If a submitter is seeking an FHWA eligibility letter for a “family” of related hardware, the submitter should choose, and must identify in its submission, which version or versions of the hardware is considered representative of the family of hardware to be used during crash testing. The submitter must provide its reasoning and rationale for choosing that representation of the family of related hardware for the crash testing, including why different devices are similar enough to constitute a family of related hardware for crash test purposes. A separate e-form must be submitted for each device in the family of hardware. If a submitter is seeking eligibility letters for a family of related hardware, then the worst case conditions must be considered when developing the crash testing matrix. The submitter must include an explanation from the crash test laboratory describing how all versions of the safety hardware are adequately addressed by the crash tests conducted.
All hardware that is to be used with auxiliary features must have those features in place during the MASH crash tests if a submitter is seeking an eligibility letter for a device with those features. For example, sign supports need signs; luminaire supports need mast arms; and work zone traffic control devices need signs, lights and/or flags if they will be marketed as being used with them.
Modifications to hardware that already has a Federal-aid reimbursement eligibility letter
Manufacturers of successfully crash-tested hardware may modify the design of their hardware. Some modifications are low risk and will have no effect on the hardware’s ability to meet crash test criteria. Other requested modifications may affect the hardware’s performance in certain crash-test scenarios.
If a manufacturer modifies any hardware device that has an existing FHWA eligibility letter, then the manufacturer must notify FHWA of the modification with a request for continued eligibility for reimbursement. For more information on this policy, see FHWA Memorandum “An open letter to all in the highway safety hardware and roadside design community”, dated May 18, 2015.
After December 31, 2015, FHWA will not accept requests for Federal-aid eligibility determinations for any modifications based on previous crash testing performed using NCHRP Report 350 criteria. All modifications to an NCHRP 350-tested device will require testing under MASH in order to receive a Federal-aid eligibility letter from FHWA. To be considered “received” by December 31, 2015, the package must be complete, including all the required documentation described in this guidance. FHWA may identify additional supporting information after that date that is necessary in order to issue an eligibility letter.
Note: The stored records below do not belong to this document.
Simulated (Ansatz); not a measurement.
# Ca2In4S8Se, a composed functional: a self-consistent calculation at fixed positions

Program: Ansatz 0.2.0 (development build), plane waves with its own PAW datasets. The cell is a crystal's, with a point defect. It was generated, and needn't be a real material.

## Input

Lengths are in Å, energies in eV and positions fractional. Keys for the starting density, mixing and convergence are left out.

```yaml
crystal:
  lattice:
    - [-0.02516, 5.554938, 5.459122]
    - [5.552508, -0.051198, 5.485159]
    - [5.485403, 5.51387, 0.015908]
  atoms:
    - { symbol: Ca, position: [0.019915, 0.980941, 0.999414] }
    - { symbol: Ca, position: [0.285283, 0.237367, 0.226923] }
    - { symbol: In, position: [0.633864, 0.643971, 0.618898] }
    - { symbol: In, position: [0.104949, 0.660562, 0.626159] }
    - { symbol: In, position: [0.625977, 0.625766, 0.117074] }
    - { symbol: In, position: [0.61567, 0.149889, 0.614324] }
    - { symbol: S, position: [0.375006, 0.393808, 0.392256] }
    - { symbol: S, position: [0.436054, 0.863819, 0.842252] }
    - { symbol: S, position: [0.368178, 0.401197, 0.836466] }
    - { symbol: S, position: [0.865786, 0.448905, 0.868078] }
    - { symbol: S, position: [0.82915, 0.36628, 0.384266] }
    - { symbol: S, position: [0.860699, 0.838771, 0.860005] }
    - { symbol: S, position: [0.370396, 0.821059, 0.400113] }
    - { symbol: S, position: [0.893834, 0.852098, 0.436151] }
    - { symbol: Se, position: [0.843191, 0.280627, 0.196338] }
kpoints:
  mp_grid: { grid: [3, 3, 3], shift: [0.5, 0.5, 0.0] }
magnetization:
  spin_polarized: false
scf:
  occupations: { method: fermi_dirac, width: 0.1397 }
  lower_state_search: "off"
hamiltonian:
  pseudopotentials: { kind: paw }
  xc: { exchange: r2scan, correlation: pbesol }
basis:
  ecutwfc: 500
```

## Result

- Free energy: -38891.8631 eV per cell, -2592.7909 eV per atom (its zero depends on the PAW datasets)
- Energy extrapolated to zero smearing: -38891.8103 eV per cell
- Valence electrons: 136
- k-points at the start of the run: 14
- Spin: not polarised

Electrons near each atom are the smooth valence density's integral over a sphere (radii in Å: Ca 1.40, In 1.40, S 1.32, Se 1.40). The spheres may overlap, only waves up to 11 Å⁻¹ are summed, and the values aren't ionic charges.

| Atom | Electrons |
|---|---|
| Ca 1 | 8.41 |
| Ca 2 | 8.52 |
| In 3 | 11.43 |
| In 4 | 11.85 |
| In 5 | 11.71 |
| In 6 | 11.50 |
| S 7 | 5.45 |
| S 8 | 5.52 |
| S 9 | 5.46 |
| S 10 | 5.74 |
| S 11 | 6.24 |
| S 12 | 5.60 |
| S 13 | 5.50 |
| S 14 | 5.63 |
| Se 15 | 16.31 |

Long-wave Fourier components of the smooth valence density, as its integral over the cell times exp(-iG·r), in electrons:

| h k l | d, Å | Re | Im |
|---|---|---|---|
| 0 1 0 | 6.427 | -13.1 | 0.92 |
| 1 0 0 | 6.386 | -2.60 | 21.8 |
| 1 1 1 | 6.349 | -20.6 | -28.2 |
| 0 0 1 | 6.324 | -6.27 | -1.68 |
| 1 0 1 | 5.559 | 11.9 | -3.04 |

It is the submitter’s responsibility to determine the effect of any modifications on the crash-tested performance of the existing hardware. FHWA has defined two categories of modifications: Significant and Non-Significant. This guidance document and a series of frequently asked questions on the FHWA Office of Safety website describe how to determine the proper category for a modification. All modifications must be submitted using the e-form, discussed earlier in Section II, and the laboratory must concur that the modifications are considered Non-Significant.
Any change is considered significant if an accredited testing laboratory concludes that it has the potential to affect the device’s ability to meet crash test criteria. To receive an updated FHWA eligibility letter, full scale crash testing must be conducted for all significant modifications to hardware devices. Each crash test that is recommended for the modified hardware in order to establish it meets crash test criteria must be listed. The submitter must provide a summary of each test considered critical and relevant to evaluate the modification(s), and the results of each test. Because of the nature of the device, or of the modification, certain recommended tests may be considered non-critical or not relevant. An engineering evaluation of each of these non-critical tests must also be provided by the submitter. The submitter must provide all documentation necessary to demonstrate that the hardware satisfies crash testing criteria, including the signed crash test reports.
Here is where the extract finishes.